Walking through a still and silent canyon, bounded by towering cliffs bordered by ancient rockfall, nothing moves, and everything within your gaze seems timeless and unchanging.  Of course, this is all an illusion. More accurately, your eyes are only capturing a few frames of nature’s eternally running motion picture.

Organizations exhibit a similar dynamic. Transformation is to be expected, and Grand Staircase Escalante Partners is experiencing an important change as we enter the new year.  Our remarkable Executive Director, Sarah Bauman, is moving on to new adventures in 2024, turning over her chair to our incoming Executive Director, Jackie Grant. 

Sarah joined GSEP in 2018 at a difficult moment. GSEP was intensely focused on challenging the diminishment of the monument ordered by President Trump. Our organizational relationship with the BLM, the managing agency, and local governments, was troubled. Our key “on the ground” program, the removal of Russian Olive from the Escalante River corridor was coming to an end, with no obvious replacement program in sight. 

Under Sarah’s leadership, GSEP successfully met each of these challenges, an accomplishment grounded in her passionate attachment to the life, landscapes, and communities of Grand Staircase / Escalante. By bringing her vibrant writing skills to all of our organizational communications, Sarah succeeded in transmitting her unique vision of this special place to our local and national supporters, and to the conservation community. 

Engaging with new leadership at the Department of the Interior and the local BLM districts, Sarah and GSEP were able to begin the repair of a strong working relationship with these agencies.  Sarah led GSEP to begin new “on the ground” programs, focused on land restoration, the mitigation of human impacts, and visitor education in “leave no trace principles”. 

Perhaps most importantly, under Sarah’s leadership, GSEP developed new relationships with the Indigenous and Tribal representatives with ancient historical ties to the monument, encouraging the inclusion of these missing voices in management decisions at GSENM. The tribal “listening sessions” that Sarah organized helped us all to listen, truly listen.

There were many high points, but the one I remember best is watching Sarah, representing GSEP,  attend the ceremony held at the White House on October 4, 2021, in which President Biden announced the new proclamation restoring GSENM to its original boundaries. 

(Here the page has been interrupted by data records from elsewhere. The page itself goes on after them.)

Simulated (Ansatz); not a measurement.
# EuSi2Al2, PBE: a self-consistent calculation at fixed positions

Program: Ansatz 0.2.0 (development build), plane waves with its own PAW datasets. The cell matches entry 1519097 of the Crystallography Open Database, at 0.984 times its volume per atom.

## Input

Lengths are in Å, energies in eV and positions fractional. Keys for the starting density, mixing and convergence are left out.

The GSEP Board of Directors extends its heartfelt thanks and gratitude to Sarah for all her contributions in building the GSEP team, growing the organization, restoring an excellent working partnership with BLM, and creating and improving relationships to bring in Indigenous voices, all toward the protection and conservation of a remarkable place, truly building reality into the “geography of hope.” 

We extend heartfelt best wishes to Sarah for success in her upcoming endeavors.